Now that you know the terrain the machine and its memory you need to understand the organization of the workers themselves. How does a GPU take 10,000 threads and coordinate them without chaos? That's the Streaming Multiprocessor, and it's more elegant than you'd expect.

Section 3: Inside the GPU SMs, Warps, Cores, and How Work Gets Organized

You now know what a GPU is (a throughput machine) and where data lives (a memory hierarchy with cliffs). The missing piece: how does a GPU actually organize 10,000 threads without descending into chaos?

The answer is a surprisingly clean hierarchy. Let's zoom in from the top.


The Streaming Multiprocessor: The GPU's Fundamental Building Block

Remember the factory from Section 1 thousands of workers doing simple arithmetic? Here's the thing the analogy skipped: those workers aren't all standing in one giant room. They're organized into departments.

A GPU isn't one giant processor. It's a collection of 40 to 132 smaller, self-contained processors called Streaming Multiprocessors (SMs). Each SM is a complete mini-engine it has its own compute units (the workers), its own fast scratchpad memory (the Shared Memory / SRAM from Section 2), its own private registers, and its own scheduler that decides what to run next. An SM doesn't need to ask the rest of the GPU for permission to do anything. It receives a chunk of work, and it grinds through it independently.

Think of the GPU as an office building. Each SM is a self-sufficient department floor it has its own desks, its own whiteboard, its own team lead. The building has shared plumbing (HBM and L2 cache, which all floors access), but each floor operates independently. When a big job comes in, the building's front desk (the GPU's global scheduler) splits it into chunks and hands one to each floor. The floors don't coordinate with each other they just crunch their assigned chunk and report back.

Why does the number of SMs matter? Because it's the GPU's parallelism ceiling. If you have 108 SMs (A100) and your workload only generates 40 chunks of work, then 68 SMs sit completely idle. More SMs = more chunks running simultaneously = more throughput. This is also why nvidia-smi reports SM-level utilization it's telling you how many floors in the building are actually occupied.

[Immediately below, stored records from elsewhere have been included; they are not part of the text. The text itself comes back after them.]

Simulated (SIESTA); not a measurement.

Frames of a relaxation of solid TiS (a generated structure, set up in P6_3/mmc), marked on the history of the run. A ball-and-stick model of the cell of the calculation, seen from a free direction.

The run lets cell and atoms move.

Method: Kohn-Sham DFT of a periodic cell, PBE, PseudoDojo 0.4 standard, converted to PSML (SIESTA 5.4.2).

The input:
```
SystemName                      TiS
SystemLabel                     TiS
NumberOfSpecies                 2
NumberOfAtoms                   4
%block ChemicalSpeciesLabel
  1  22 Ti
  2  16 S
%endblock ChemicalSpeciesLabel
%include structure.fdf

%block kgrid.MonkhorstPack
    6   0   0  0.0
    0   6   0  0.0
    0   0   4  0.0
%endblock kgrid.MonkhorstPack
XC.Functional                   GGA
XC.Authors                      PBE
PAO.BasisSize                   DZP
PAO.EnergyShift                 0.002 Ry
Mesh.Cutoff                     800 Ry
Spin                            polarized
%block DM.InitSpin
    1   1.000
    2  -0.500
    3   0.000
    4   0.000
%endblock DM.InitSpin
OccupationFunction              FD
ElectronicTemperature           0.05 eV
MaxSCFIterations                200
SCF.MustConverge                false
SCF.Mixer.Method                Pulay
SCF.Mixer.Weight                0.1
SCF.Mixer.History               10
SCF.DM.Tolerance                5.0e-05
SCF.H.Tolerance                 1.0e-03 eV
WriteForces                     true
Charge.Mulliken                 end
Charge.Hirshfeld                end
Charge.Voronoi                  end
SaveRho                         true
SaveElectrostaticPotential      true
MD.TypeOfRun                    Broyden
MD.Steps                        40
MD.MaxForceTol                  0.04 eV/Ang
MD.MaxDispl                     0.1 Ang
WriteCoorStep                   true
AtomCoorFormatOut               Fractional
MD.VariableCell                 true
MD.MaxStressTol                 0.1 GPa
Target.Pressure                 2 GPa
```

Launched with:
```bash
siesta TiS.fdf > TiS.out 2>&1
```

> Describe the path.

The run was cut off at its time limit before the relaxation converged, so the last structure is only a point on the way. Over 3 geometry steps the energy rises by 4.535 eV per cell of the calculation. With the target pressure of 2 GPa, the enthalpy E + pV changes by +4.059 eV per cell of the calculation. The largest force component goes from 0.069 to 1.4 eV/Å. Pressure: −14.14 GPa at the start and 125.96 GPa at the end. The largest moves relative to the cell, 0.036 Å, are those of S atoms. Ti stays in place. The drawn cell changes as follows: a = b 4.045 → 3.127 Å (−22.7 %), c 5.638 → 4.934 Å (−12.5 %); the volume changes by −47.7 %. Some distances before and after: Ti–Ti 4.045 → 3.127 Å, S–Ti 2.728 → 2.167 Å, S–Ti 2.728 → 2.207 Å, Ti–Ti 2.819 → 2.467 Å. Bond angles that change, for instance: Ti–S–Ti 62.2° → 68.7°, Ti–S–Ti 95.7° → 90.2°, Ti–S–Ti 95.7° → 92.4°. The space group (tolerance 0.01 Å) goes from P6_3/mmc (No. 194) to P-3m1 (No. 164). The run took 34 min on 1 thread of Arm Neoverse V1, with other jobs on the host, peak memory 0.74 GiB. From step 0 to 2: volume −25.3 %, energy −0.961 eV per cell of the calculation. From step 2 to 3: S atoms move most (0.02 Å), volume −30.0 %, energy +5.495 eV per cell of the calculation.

But saying "an SM has compute units" is vague. What kind of compute units? It turns out there are two very different types inside each SM, and understanding the difference is essential.


CUDA Cores and Tensor Cores: Two Kinds of Workers

Inside each SM sit two types of compute units, and understanding the difference matters for everything that comes later.

CUDA Cores are general-purpose arithmetic units. Each one handles a single floating-point multiply-add per clock cycle one number in, one number out. They're versatile: any FP32 or FP64 math goes through them. An A100 SM has 64 CUDA cores, giving it 6,912 total across all 108 SMs. When people say "the GPU has thousands of cores," these are what they mean.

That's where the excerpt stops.